Netanyahu officially indicted for fraud

Israel’s Attorney General Avichai Mandelblit has decided to officially indict prime minister Benjamin Netanyahu for fraud, bribery and breach of trust.

In the beginning of October, Netanyahu’s defense team received the opportunity to present the Israeli prime minister’s position to the state prosecution since he was being accused of bribery, fraud and breach of trust in three separate cases, labeled ‘case 1000’, case ‘2000’ and case ‘4000’. The prosecution, lead by Mandelblit himself, has been working on these cases for the last couple of years.

The prime minister has always downplayed the accusations as a witch hunt against him and the Likud party. However, the Attorney General painted a rather unflattering picture of Netanyahu today. According to Mandelblit, the pm has incessantly enriched himself by accepting certain goods and securing preferential treatment for certain media. The defense presented by Netanyahu’s team of lawyers did not impress the Attorney General.

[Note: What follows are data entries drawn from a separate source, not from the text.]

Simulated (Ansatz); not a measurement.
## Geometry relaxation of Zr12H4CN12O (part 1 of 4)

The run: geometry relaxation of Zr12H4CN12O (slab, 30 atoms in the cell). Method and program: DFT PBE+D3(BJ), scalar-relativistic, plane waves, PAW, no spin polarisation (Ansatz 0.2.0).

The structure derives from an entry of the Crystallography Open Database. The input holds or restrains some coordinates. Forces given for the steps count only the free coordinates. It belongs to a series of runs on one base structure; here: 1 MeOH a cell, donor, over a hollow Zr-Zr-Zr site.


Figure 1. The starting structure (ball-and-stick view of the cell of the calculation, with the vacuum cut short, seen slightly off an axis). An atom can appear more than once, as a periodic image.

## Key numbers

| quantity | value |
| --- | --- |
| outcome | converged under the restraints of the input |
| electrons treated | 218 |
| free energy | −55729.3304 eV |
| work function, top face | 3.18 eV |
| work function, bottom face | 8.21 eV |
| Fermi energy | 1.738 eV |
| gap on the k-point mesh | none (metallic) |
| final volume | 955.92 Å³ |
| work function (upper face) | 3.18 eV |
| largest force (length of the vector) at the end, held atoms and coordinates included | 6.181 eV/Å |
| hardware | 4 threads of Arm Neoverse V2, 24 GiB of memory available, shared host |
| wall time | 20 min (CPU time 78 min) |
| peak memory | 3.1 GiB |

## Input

Details of the accusations 

Case 1000 centers around suspicions that Netanyahu received hundreds of thousands of shekels worth of gifts in the form of boxes of champagne, cigars and other such luxury goods from Hollywood tycoon Arnon Milchan. According to the draft indictment Netanyahu “acted while manning public roles in favor of Milchan in numerous personal and business affairs, while he was in a grave conflict of interests between the common good and his personal commitment to Milchan.”

According to Netanyahu it’s permissible to receive gifts from friends. Another line of defense is that, apparently, his wife Sara may have asked Milchan personally to arrange the presents without his knowledge.

Case 2000 treats the Prime Minister’s involvement in promoting legislation that would disadvantage the free daily newspaper Hayom, in the interest of their main competitor Yedioth Ahronoth and its news site Ynet, lead by publisher Arnon Mozes. Yedioth Ahronoth is Israel’s best-selling newspaper and the question at hand is if Netanyahu’s actions constitute a conflict of interests, since Mozes allegedly promised Netanyahu favourable coverage in return for the legislation.

Netanyahu’s rather salient and wavering reply is that both Mozes and he were only trying to manipulate one another and neither of them had the intention of following through with the proposal.

Case 4000, considered the most painful of the three, handles the suspicions that Netanyahu acted in the interest of former Bezeq owner Shaul Elovitch that helped him to profit by more than a billion shekels. In return for his services, as with case 2000, Netanyahu was promised favourable coverage on the Walla website, which is under Elovitch’s direction. This case was first brought to light by Haaretz in 2015, when Netanyahu was Minister of Communications as well as Prime Minister. This is the only case of the three in which he faces charges of bribery, as well as fraud and breach of trust.

Netanyahu’s defense in this case is that there isn’t any clear evidence of his involvement in Bezeq’s profits and the subsequent media coverage. Also, he claims that the Walla coverage wasn’t beneficial to him at all and, according to him, no one has ever been accused of bribery for receiving good press.

Political mess

For now, Netanyahu won’t have to step down. This will only be necessary if he’s found guilty on the charges in question and no further means of appeal remain at his disposition. According to Israeli media, it is the first time in the history of the country that an acting prime minister is being prosecuted. Netanyahu has been prime minister for the last 13 years, making him the longest serving pm of Israel.

This case only makes Israel’s internal political situation more difficult. Two rounds of elections have already been held during which Netanyahu appeared unable to form a government. And since Benny Gantz, leader of the Blue and White Party, has not succeeded in bringing this task to a good end either, a third round of elections seems to be on the horizon.